The Empowered Christian Life, by J. I. Packer
Miracles of New Creation
The coming of Christ the Savior has meant the outpouring of the Spirit on the church and on the world. And the Holy Spirit comes with power. In the New Testament we see this power manifested in all the aforementioned modes: the ability to perform set tasks and overcome temptation, the ability to impact others through preaching and witness, and the ability to act as a channel for God’s power in miracles, healings, and the like. Let us consider each of these three modes, in reverse order.
First, in the gospels, we encounter works of power in the physical realm, including miracles of nature and healings of all sorts. The scriptural phrase “signs and wonders” describes them.
These are, to use C.S. Lewis’s apt phrase, “miracles of the new creation,” in which the power of God that created the world works again to bring something out of nothing, that is, to cause an inexplicable state of affairs in terms of what was there before. Everyone knows you cannot get food for five thousand out of five loaves and two fishes, but Jesus did it. Everyone knows you cannot bring the dead back to life, but Jesus on three occasions brought the dead back to life.

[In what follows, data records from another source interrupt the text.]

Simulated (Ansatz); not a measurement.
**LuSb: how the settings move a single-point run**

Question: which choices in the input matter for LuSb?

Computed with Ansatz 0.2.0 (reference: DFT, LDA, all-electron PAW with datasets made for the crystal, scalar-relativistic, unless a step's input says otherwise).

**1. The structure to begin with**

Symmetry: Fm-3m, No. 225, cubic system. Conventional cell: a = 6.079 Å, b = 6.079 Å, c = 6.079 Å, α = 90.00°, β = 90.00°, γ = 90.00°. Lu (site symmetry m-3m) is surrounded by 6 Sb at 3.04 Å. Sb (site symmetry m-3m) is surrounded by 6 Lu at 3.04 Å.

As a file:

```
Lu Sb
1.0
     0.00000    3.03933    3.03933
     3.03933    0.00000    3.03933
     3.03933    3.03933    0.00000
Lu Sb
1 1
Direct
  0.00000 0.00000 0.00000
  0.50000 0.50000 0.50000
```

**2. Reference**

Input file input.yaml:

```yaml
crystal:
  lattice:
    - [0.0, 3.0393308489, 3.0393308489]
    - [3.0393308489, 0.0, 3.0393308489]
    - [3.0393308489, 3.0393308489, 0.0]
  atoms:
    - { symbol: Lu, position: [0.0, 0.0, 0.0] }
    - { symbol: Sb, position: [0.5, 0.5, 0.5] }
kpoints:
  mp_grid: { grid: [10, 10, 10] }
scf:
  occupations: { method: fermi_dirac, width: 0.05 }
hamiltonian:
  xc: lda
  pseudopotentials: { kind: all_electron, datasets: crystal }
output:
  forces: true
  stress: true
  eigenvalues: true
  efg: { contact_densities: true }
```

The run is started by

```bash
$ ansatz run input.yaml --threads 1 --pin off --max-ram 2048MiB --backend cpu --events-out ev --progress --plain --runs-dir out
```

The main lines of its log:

To be sure, these three “raisings from the dead” were only resuscitations; in each case, the person died again a little further down the line. Jesus, however, rose from the dead never to die again. His resurrection is an even more remarkable miracle of new creation—indeed, the normative one: Christ is the first fruits, the beginning of the new creation of God, as the New Testament itself says.
Words of Power
One reads on in the New Testament and finds, second, that words of power in Christian communication are very much a part of the gospel story and of the story of the new church. Luke is particularly interested in the power of God, and there are several texts in Luke that are significant here.